Reputation: 573
Having a list with N (large number) elements:
from random import randint
eles = [randint(0, 10) for i in range(3000000)]
I'm trying to implement the best way (performance/resources spent) this function below:
def mosty(lst):
sort = sorted((v, k) for k, v in enumerate(lst))
count, maxi, last_ele, idxs = 0, 0, None, []
for ele, idx in sort:
if(last_ele != ele):
count = 1
idxs = []
idxs.append(idx)
if(last_ele == ele):
count += 1
if(maxi < count):
results = (ele, count, idxs)
maxi = count
last_ele = ele
return results
This function returns the most common element, number of occurrences, and the indexes where it was found.
Here is the benchmark with 300000 eles.
But I think I could improve, one of the reasons being python3 sorted
function (timsort), if it returned a generator I didn't have to loop through the list twice right?
My questions are:
Is there any way for this code to be optimized? How?

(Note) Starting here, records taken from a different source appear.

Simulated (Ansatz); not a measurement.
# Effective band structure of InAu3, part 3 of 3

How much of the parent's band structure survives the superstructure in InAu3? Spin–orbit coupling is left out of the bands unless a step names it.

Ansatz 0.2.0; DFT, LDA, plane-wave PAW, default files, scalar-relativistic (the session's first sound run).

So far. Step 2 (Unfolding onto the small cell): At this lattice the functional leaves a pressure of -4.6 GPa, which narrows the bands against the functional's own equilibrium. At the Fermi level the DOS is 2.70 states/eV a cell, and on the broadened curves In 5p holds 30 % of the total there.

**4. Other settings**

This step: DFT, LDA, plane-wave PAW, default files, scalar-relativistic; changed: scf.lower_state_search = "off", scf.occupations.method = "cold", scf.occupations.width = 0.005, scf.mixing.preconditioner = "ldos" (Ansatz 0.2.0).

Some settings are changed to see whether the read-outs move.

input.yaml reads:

With a lazy sorting I sure it would be, am I right? How can I implement lazy timsort
Upvotes: 0
Views: 148
Reputation: 2910
If you are willing to use numpy, then you can do something like this:
arr = np.array(eles)
values, counts = np.unique(arr, return_counts=True)
ind = np.argmax(counts)
most_common_elem, its_count = values[ind], counts[ind]
indices = np.where(arr == most_common_elem)
HTH.
Upvotes: 2
Reputation: 46911
did not do any benchmarks, but that should not perform that badly (even though it iterates twice over the list):
from collections import Counter
from random import randint
eles = [randint(0, 10) for i in range(30)]
counter = Counter(eles)
most_common_element, number_of_occurrences = counter.most_common(1)[0]
indices = [i for i, x in enumerate(eles) if x == most_common_element]
print(most_common_element, number_of_occurrences, indices)
and the indices (the second iteration) can be found lazily in a generator expression:
indices = (i for i, x in enumerate(eles) if x == most_common_element)
if you need to care about multiple elements being the most common, this might work for you:
from collections import Counter
from itertools import groupby
from operator import itemgetter
eles = [1, 1, 1, 2, 2, 2, 3, 3, 3, 4, 4, 5, 5]
counter = Counter(eles)
_key, group = next(groupby(counter.most_common(), key=itemgetter(1)))
most_common = dict(group)
indices = {key: [] for key in most_common}
for i, x in enumerate(eles):
if x in indices:
indices[x].append(i)
print(most_common)
print(indices)
you could of course still make the indices
lazy the same way as above.
Upvotes: 2